LONDON — As Ash Barty has made her way through the draw at Wimbledon, her every move has been followed back home in Australia in microscopic detail.
Fifty years after Evonne Goolagong won the first of her two Wimbledon titles, Barty has been front and center in newspapers and on TV and radio broadcasts, each win raising the excitement and expectations.
For some players, that kind of pressure could be suffocating, but for Barty, the world No. 1, it is just part of being a professional. Nothing, it seems, gets to her — not the odd bad bounce, not a slippery grass court and not even the hopes of a nation.
“It’s almost irrelevant to me,” said Barty, who plays 2018 champion Angelique Kerber in her first Wimbledon semifinal appearance on Thursday.
“I love the fact that Australians at home, the fans, are able to get behind all of us that are here. But I don’t read the papers. I don’t see that white noise as such. I don’t read it. It doesn’t faze me. It’s not something that I focus on.”
Her game appears to be in great shape. At times, it seems she plays on instinct, reacting to the bounce of the ball in whatever way she feels at the time, rather than trying to play in a particular style. She is as tactical at the net as she is on returns, and she is as adept with her slice as she is with her power.

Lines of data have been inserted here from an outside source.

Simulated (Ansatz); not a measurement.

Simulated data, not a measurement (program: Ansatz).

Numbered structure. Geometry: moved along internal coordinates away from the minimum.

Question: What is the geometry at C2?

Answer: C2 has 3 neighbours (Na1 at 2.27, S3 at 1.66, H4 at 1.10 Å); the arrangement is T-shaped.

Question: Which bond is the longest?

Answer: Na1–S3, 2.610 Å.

Being thousands of miles from home takes some of the pressure off Barty’s shoulders. When she plays at the Australian Open, all eyes are on her from the weeks leading up through every day of the tournament, as the clamor for Australia’s first home winner since Chris O’Neil (1978) dominates the headlines.
“As Australian tennis players, we’re in one of the few countries that are a Grand Slam nation,” she said. “Without a doubt it adds to the excitement, it adds to the calendar that we do have a tournament in our own backyard.”
But Barty has never really worried what people think and has been more than happy to do her own thing, just as she did when she took time out of the sport as an 18-year-old, choosing to put down her racquets and play top-level cricket back home.
Upon her return, her story has been one of success ever since: a first Grand Slam title on the French Open clay in 2019 and the No. 1 ranking as the icing on the cake. That brought more attention, but it seems to sit pretty comfortably on her shoulders.
“I’m in touch with my family. I know that they’re watching. That to me is all that matters,” she said. “I know the people that I love and the people that love me back are watching. They’re living through this journey with me.”
Barty is also the first Australian to reach the semifinals at Wimbledon since Jelena Dokic in 2000, and with every win, she gets a little closer to emulating Goolagong, who won her second title here in 1981 and remains the most recent Australian champion on the women’s side.
When she won the junior title here as a 15-year-old in 2011, one of the first messages of support came from Goolagong, who still remains a mentor and friend today.
During her Wimbledon run, Barty has been wearing a special Fila scallop dress, similar to the one Goolagong wore in 1971, to commemorate her championship. She made sure it was OK with Goolagong before deciding to wear it.
After beating fellow Australian Ajla Tomljanovic in the quarterfinals on Tuesday, Barty said she was living her dream, playing on the biggest stage at the biggest tournament in the world.
Not overly superstitious, Barty has not allowed herself a peek at the Wimbledon trophy, which sits in a case just before the entrance to the court the players pass through. Two more wins and she’ll be able to hoist it herself.
“I can’t say I’ve watched too many Wimbledon finals and watched other players lift the trophy,” she said. “I remember enjoying watching Simona [Halep] lift up the beautiful trophy a couple of years ago. Hopefully I’ll get close enough to have a good look.”